Homefront a priority for Obama
When the late Russell Wiggins was editor of the Washington Post in the 1960s, he liked to say that in American foreign and security policy, "the stockade comes first."
He was referring to the Old West when the cavalry rode out from the stockade, or fort, to protect settlers from marauding outlaws or Indians on the warpath. But if the horse soldiers were forced to choose between defending the far-flung settlers or their home base, the stockade came first. Otherwise, the cavalry would be unable to defend anyone.
Today, Americans see their armed forces and diplomats stretched thin, their politicians bitterly divided, the economy limping, and allies willing to stand by while the U.S. polices the globe. Maybe it is time for Americans to tell the world that, if Americans are forced to choose, the stockade will come first.
That may have been the intent, even if inadvertent, of President Obama last week when he canceled a trip to Indonesia and Australia for the second time so that he could attend to the vast oil spill along the Gulf Coast.
Today marks the 66th anniversary of the allied landings in Normandy in 1944, not only the largest and most dangerous cross-water invasion in history but the emblem of American power projection that now extends further than that of the Roman or Mongol empires. U.S. forces fighting in Afghanistan are direct descendants of those who fought in Normandy 66 years ago.

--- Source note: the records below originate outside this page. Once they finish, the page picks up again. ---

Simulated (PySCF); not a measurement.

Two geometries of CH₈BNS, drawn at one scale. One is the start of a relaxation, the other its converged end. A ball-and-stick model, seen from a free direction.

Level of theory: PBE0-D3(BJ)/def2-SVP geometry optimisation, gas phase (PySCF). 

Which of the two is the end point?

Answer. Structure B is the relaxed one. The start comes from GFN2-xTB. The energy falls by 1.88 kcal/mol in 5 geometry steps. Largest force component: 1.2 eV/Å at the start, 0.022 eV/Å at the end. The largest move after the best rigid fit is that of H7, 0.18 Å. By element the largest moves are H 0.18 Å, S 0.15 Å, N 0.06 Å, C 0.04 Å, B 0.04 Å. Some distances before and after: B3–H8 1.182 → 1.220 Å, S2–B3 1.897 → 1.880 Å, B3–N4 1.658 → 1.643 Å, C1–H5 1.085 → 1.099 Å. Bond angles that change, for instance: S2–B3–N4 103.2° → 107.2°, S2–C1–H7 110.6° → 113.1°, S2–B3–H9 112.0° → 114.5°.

Given that stretch, Americans should consider retrenching, pulling back from some foreign engagements but not retreating into a "Fortress America." The posture of the U.S. should be somewhere between walking the streets as the policeman of the world and being a watchman on the ramparts of an isolationist citadel.
President Obama started down this path in the National Security Strategy he issued last month — but made only the first moves. "Our strategy starts by recognizing that our strength and influence abroad begins with the steps we take at home," the president wrote.
He said the U.S. should expand its economy, reduce the federal deficit, better educate the nation's children, develop clean energy and cut dependence on foreign oil. The president asserted: "We must see innovation as a foundation of American power."
Addressing other nations, he cautioned: "The burdens of a young century cannot fall on American shoulders alone — indeed, our adversaries would like to see America sap our strength by overextending our power." He vowed that the U.S. would not go it alone but then said little about getting others to pick up a share of the military, diplomatic and economic burden.
Japan, South Korea and other allies and friends in Asia need to assume some of the load now carried by the U.S. for the common defense. In a key measure, defense spending, only tiny Singapore bears a burden equal in proportion to that of the U.S.
In the most recent year examined, the Stockholm International Peace Research Institute found the U.S. spent 4 percent of its wealth on defense; Singapore spent 4.1 percent. The rest trailed far behind, ranging from 0.9 percent in Japan to 1 to 2 percent in Indonesia, Thailand and Australia and to 2 and 2.6 percent in Taiwan, India and South Korea.
Asians often complain about the overwhelming presence of U.S. forces, which American taxpayers pay for. Those Americans would surely be glad if Asian taxpayers picked up some of that burden.